UOB Unveils Capital Return Plan with Special Dividend, Buyback

TigerNews SG
20 Feb

The board of United Overseas Bank (UOB) has announced a S$3 billion plan to distribute residual capital over the next three years, aiming to reduce excess capital.

The bank proposed a special dividend of S$0.50 per share in two tranches in 2025—distributing S$800 million of UOB's residual capital.

The company also introduced a S$2 billion share buyback program to repurchase shares from the open market and cancel them over the next three years.

UOB reported on Wednesday (February 19th) that its net profit for the fourth quarter ending December 31, 2024, was S$1.52 billion, an 8.6% increase from S$1.4 billion in the same period last year.

UOB CEO Wee Ee Cheong said at the bank's fourth-quarter earnings briefing on Wednesday, "Our disciplined approach to pursuing long-term growth in a steady manner has served us well, and we are confident in enhancing shareholder value in the coming years."

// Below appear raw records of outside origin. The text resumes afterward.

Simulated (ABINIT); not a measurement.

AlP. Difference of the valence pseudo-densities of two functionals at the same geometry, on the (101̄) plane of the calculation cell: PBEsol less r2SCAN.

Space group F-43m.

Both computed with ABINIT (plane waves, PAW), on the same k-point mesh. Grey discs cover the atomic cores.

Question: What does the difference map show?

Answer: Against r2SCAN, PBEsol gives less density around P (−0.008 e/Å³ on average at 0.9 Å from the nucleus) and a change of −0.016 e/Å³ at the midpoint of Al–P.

The plan is a long-awaited move by UOB. At the third-quarter earnings briefing in November 2024, Wee said the bank was open to investing excess capital in growth or returning it to shareholders, whether through share buybacks or more dividends.

Previously, analysts and investors had been focusing on Singapore banks' capital return plans, as all three banks have excess capital due to Basel IV reforms.

As of December 2024, UOB's Common Equity Tier 1 (CET-1) capital adequacy ratio stood at 15.5%. Factoring in Basel IV reforms, its fully loaded CET-1 ratio would be 15.4%.

UOB Group CFO Lee Wai Fai said, "With a strong capital position, we are confident in continuing to deliver consistent and stable returns to shareholders."

He noted that the bank is committed to reducing its CET-1 ratio to 14%.

After the distribution plan, UOB may have several hundred million dollars of residual capital left, although "that number could grow as the base expands."

Lee added, "If profitability is stronger, then technically, the CET-1 ratio will be higher because you are increasing the base."

He also pointed out the need to retain capital to drive growth, especially as the bank remains confident in ASEAN's prospects. "We believe there is still some work to be done in the region, and we believe we need risk-weighted assets to drive this regional growth vision."

DBS Bank was the first among local banks to return excess capital. In November 2024, DBS surprised the market by announcing a S$3 billion share buyback program alongside its third-quarter earnings. This was in addition to DBS' regular dividends and previously announced special dividends and scrip dividends.

DBS Bank supplemented this at its fourth-quarter earnings briefing last week, stating that it would distribute a capital return dividend of S$0.15 per share quarterly. The dividend will be paid in FY2025, with similar amounts to be distributed over the next two years.

As for OCBC, its management previously stated that it prefers to return excess capital to shareholders through dividends rather than share buybacks.

The company also aims to retain its excess capital as a reserve to support franchise liquidity and potential inorganic growth opportunities. OCBC will announce its fourth-quarter results on February 26.